All of this is impossible using XML. In XML you have to parse the complete tree before you can find out if something has reached completion, so you have to try parsing every little chunk of data coming from the network, because it might just be the last one you've been waiting for - this makes processing more expensive. Again, you may be wrapping a non-XML framing protocol around XML, that should work. In the case of XMPP this is however not being done:
- "You're correct in your assertion that framed data would mean clean binary transfers, but that isn't a goal of XMPP - anyone shipping binary data directly through XMPP is simply doing something inefficient. If you do want to ship large binary objects, it's more efficient to send them either via email, or send a URL via XMPP, and ship the data by a more suitable protocol."

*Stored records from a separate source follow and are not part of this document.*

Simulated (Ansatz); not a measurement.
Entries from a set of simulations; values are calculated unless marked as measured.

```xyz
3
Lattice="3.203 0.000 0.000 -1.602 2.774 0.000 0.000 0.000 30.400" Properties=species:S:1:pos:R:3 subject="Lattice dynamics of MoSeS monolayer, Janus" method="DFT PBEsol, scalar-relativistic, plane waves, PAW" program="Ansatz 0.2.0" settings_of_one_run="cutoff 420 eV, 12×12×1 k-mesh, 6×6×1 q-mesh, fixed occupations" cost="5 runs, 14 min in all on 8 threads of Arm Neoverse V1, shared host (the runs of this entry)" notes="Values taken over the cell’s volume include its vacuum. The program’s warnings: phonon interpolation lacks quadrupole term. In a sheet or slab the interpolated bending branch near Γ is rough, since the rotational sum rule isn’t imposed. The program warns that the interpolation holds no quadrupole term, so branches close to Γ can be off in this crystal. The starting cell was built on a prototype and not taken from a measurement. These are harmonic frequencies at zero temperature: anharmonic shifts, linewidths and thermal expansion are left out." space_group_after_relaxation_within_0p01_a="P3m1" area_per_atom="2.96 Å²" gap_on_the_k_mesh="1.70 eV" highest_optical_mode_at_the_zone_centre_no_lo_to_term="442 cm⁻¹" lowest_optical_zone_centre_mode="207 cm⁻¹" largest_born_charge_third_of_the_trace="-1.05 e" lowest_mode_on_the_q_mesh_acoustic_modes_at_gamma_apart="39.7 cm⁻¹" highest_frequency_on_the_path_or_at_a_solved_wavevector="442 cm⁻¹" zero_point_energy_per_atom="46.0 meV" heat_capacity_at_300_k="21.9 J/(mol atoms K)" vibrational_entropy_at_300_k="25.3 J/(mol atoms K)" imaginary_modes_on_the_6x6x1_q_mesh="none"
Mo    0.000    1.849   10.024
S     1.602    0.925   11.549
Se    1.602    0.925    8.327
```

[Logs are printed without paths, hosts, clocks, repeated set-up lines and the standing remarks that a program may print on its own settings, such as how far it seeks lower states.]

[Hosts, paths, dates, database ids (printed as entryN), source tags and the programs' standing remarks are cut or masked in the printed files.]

Flash and some other applications introduced null bytes into the XML stream to frame packets. This doesn't help optimizing read operations, but at least gives you a chance to postpone parsing. XMPP could adopt that.
XMPP looks like XML
One advantage of XML is the existence of ready to use parsers, and by now many of them handle the XMPP dialect pretty well. In fact XMPP developers prefer if you don't roll your own. In order to employ such an XML parser, Jabber developers need to tweak certain things before and after parsing:
- XMPP does not allow encodings other than UTF-8, but UTF-16 is a requirement for XML compliance.
- XMPP forbids XML comments.
- XMPP forbids processing instructions, like <?include ...
- XMPP does not allow unescaped use of > as the XML spec expects.
- See also Mr. Karneges' mail.
- XMPP applications do not implement namespaces properly.
- XMPP doesn't properly close its document (the stream in that case) when negotiating TLS, instead it reopens a stream on the existing stream. The end result is not a valid XML document. Same thing when using compression.
See also elmex' AnyEvent-XMPP Parser comments.
Having to Guess the Meaning of a Packet
The PSYC protocol provides you with a method (or message code, message type) for every protocol message, which immediately makes it clear what the meaning (semantics) of the packet is, whereas a Jabber server, even psyced, has to closely look at what a client or server sends and find out what it wants. This means parsing the complete XML packet, no matter who it is intended for, then inspecting a lot of individual aspects of every packet. For example,
<presence from='foo' to='bar'/>
is what we call a _notice_friend_present, while the Jabber construct
<presence from='foo' to='bar'> <x xmlns='jabber:x:delay stamp='20051015T20:07:42' from='foo'/> </presence>
is a _status_friend_present in PSYC terminology. While in PSYC we can quickly glance at the method name, then decide what other parts of the packet we need, in Jabber we have to look at all the attributes and children to figure out what semantic meaning the packet has, before we can start acting upon it. The lack of a method name as a unified speedway to packet interpretation makes programming XMPP applications harder than it needs to be.
MUC the "Multi-User Conference"
MUCs are organized in the most natural way you would expect a chatroom to be organized: It is running somewhere on a server, all users register with it, all communication flows through the server of the chatroom. You could say XMPP MUC implements the most straightforward way to implement a chatroom, similarely to most webchats.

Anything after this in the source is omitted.